Apr 29, 2026 8:31:54 AM
If You Can’t Let Go Before Vacation… That’s A Problem
As we get ready to move into May, many business owners and leaders are starting to think about time off. Vacations get booked, calendars get blocked, and out-of-office replies get drafted. But behind the scenes? Very little actually gets let go.
For many leaders, stepping away from the business (even for a few days) creates a level of discomfort that’s hard to ignore. This isn’t because the team isn’t capable, but because delegation hasn’t fully landed. The hidden cost of “holding on” is seen all the time.
Leaders who:
- Hold onto key decisions until the last possible moment
- Stay looped into every email “just in case”
- Delay handing over responsibility because it feels quicker to do it themselves
And in some cases they’re still personally handling things like:
- Booking travel
- Organizing itineraries
- Managing personal commitments
Tasks that could very easily be handled by someone else. On the surface, it feels efficient, but in reality, it creates friction everywhere.
What actually happens when leaders don’t delegate?
When delegation doesn’t happen properly, a few things tend to follow:
1. Bottlenecks form quickly
Work slows down because everything still routes through one person.
2. Teams hesitate
Even strong team members second-guess themselves when ownership isn’t clearly handed over.
3. Trust erodes (quietly)
Not through conflict, but through a lack of belief in their ability to step up.
4. Leaders don’t truly switch off
They’re technically away… but still mentally operating the business.
The part most leaders don’t expect is that it’s not just about time off, but It’s also about how the business operates when you’re not in the room. Because if things stall, pause, or require constant check-in, then that’s not a vacation problem, that’s a leverage problem.

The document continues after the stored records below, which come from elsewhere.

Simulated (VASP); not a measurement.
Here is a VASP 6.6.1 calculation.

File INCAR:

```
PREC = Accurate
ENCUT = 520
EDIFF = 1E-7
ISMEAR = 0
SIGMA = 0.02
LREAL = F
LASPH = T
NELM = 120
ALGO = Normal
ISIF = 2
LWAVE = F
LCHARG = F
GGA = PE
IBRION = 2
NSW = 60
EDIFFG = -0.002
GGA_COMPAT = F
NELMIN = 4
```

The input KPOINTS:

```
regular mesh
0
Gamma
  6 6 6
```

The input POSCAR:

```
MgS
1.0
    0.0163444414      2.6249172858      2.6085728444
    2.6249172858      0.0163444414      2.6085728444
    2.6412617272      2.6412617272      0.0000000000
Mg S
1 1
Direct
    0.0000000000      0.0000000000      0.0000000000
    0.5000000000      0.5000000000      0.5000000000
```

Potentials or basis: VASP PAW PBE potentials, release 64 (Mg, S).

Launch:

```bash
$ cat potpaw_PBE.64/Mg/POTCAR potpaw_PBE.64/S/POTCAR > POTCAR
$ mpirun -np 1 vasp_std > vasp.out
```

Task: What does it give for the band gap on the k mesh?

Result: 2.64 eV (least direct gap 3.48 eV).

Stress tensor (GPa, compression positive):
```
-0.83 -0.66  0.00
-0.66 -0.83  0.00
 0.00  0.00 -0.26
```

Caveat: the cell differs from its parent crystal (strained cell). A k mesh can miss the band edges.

“If you can’t step away from your business for a week, the issue isn’t time - it’s trust and structure.”
— Vicki Bates, CEO, Professional Executive Associates
Where delegation often breaks down, in our experience, it’s rarely about capability, It’s about clarity.
- What exactly is being delegated?
- What does “done” look like?
- Where does decision-making authority start and stop?
- How should updates be handled?
Without that structure being in place, delegation then feels risky, and then leaders hold on to everything. This is exactly where the Executive Leverage Framework (ELF) comes in.
At Professional Executive Associates, we’ve built the Executive Leverage Framework (ELF) to address this challenge directly. It’s not about offloading tasks randomly. It’s about creating a structured, trusted way for leaders to:
- Delegate with confidence
- Empower their support team (or Executive Assistant)
- Increase execution capacity without increasing personal workload
When it’s working well, something shifts. Leaders stop being the bottleneck, Teams step forward with confidence and time away actually feels like time away.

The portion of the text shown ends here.